I realize this isn’t a purely marketing/advertising oriented topic, but it doesn’t speak well for Delta Airline’s brand. And it’s an example of how one small incident can blow up to tarnish the carefully crafted market perception of any corporate brand image.
I’m in disbelief over the news that Emily Gillette, 27, of Santa Fe, N.M., was removed from a Delta Airlines plane bound for New York City for breastfeeding her baby at the back of the plane. Can anyone please explain to me what is going on in our culture with respect to the obviously human and natural need to breastfeed in public? This is one incident Delta is going to have to handle very delicately. Say she was wrong, and you disenfranchize a large portion of your public, say she’s right, and you position yourself as “too liberal”. Catch 22 for Delta.
Personally, I don’t understand why breastfeeding your baby (in private or public) can be seen as socially unacceptable. Why do we continue to think of women’s breasts primarily in a sexual way? Breasts are not genitals, and are naturally designed to feed babies. Why do we insist on making them “dirty” and sexual in every nearly every context? If men could breastfeed, this would be a non sequitur.

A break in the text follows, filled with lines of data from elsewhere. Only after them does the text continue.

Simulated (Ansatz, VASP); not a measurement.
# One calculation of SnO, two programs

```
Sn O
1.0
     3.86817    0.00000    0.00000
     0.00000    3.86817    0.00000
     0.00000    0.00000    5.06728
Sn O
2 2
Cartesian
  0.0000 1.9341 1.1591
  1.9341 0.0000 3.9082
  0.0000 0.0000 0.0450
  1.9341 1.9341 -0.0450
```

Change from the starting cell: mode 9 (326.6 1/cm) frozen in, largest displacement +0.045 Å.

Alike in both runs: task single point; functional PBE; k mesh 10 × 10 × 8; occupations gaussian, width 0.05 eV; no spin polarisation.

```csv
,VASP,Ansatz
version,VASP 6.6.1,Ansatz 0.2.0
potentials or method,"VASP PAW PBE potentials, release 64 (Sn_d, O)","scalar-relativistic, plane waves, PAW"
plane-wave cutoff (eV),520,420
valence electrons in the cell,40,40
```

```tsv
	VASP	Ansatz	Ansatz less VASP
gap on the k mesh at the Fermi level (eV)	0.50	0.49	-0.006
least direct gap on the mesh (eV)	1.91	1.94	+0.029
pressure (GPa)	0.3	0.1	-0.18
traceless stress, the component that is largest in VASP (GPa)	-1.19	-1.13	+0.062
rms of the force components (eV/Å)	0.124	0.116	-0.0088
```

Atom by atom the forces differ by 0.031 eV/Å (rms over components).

Okay…maybe she could have just covered up with a blanket, and quieted the staff. And perhaps there were issues that the baby is 22 months old, and her nipple may have been partially exposed. Would this have not been an issue if the baby was 2 months old instead of 22 months? Should that matter?
Which would you rather have onboard YOUR next flight? A quietly fed infant, or a screaming baby and frustrated Mother?
From a marketing perspective, this is a great example of what a brand is. It’s not just your logo or tagline, but how you’re image is perceived – and flows through every aspect of your operation. When one policy or customer interaction becomes negative, it can easily “take-down” the brand itself. And when that happens, you’ll feel it financially.